Bashar al-Assad has become the latest Mideast Milosevic. Amnesty International released a report this week documenting "systematic persecution on a vast scale" by Bashar al-Assad's Syrian secret police and paramilitary forces against Syria's democracy movement. Amnesty's report portrays a gruesome catalogue of documented and independently corroborated atrocities committed in the name of Assad and his subordinates against the Syrian people by his regime. Almost 2,500 people have been killed by Assad's forces since the start of the uprising and untold thousands more have been tortured, imprisoned, or wounded.

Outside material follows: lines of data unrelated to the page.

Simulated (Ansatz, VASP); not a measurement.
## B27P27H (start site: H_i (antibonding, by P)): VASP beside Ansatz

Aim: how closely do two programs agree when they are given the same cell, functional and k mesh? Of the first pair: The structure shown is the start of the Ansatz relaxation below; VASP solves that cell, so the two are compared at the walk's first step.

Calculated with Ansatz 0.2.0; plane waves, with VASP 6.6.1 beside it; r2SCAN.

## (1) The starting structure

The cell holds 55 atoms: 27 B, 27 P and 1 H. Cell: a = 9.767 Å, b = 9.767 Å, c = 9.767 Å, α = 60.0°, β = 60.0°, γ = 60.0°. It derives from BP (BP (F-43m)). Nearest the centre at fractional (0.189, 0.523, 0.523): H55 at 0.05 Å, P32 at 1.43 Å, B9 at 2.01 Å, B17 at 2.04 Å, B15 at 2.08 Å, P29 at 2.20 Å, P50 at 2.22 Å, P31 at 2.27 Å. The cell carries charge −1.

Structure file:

None of this, however, accurately portrays the full extent of the atrocities Assad's henchmen are committing throughout Syria day in and day out.
Amnesty's report includes video smuggled out of Syria of 45 bodies of detainees who were tortured and dumped on roadsides. "The accounts of torture we have received are horrific. We believe the Syrian government to be systematically persecuting its own people on a vast scale," said Amnesty's Syrian researcher Neil Sammonds and a courageous Damascus-based human rights lawyer, Razan Zeitouneh.
Substantiating portions of Amnesty's detailed allegations, Adnan al-Bakkour, the Attorney General of the city of Hama, defiantly resigned in a video statement over the killing of over 70 detainees in his city in recent days.
Amnesty's report is just the latest in an alarming list of atrocities being documented by Syrian human rights organizations and international human rights monitors. Just last week, the UN Human Rights Council overwhelmingly adopted a resolution condemning Syria for " ...grave and systematic human-rights violations." The resolution censured Syria for every type of human rights crime, ranging from arbitrary executions, the torture of children, ill-treatment of innocent detainees -- you name it.
The Assad regime denies that it is responsible for any hair being harmed on any Syrian, robotically resorting to the absurd canard that reports of abuse are fabrications hatched by armed terrorist groups. The Assad regime will never perfect the Big Lie. Having had enough of their blather condoning the regime's conduct, the State Department blacklisted "shameless tool and regime mouthpiece" Syrian Foreign Minister Walid Moallem, a former ambassador to Washington, and Bouthaina Shaaban, a top political media adviser to Assad, whom I had the privilege to confront during a television debate a couple of years ago on Lebanese television. Bravo to State for its choice words leveled at Syria's version of Tariq Azziz.
So far, despite repeated media demands, the Syrian government has been unable to produce a shred of evidence that any such "armed terrorist group" exists or is responsible for the crimes committed.
Assad's use of murder, torture and abuse against unarmed, courageous Syrians is perilously close to remaining just another occasional media story since it is so pervasive, consistent and, well, "expected" from a regime that has defied every call from the international community to cease and desist. Moreover, unlike his more hapless Libyan counterpart who permitted global media access to Libya, Assad has sealed Syria off.
To his undeserving credit, Assad's ploy has limited media coverage of the popular revolt against his regime. Regrettably, most media outlets are still giving short shrift to the stories of human rights abuses inside Syria because they are unable to report from inside the prison-state.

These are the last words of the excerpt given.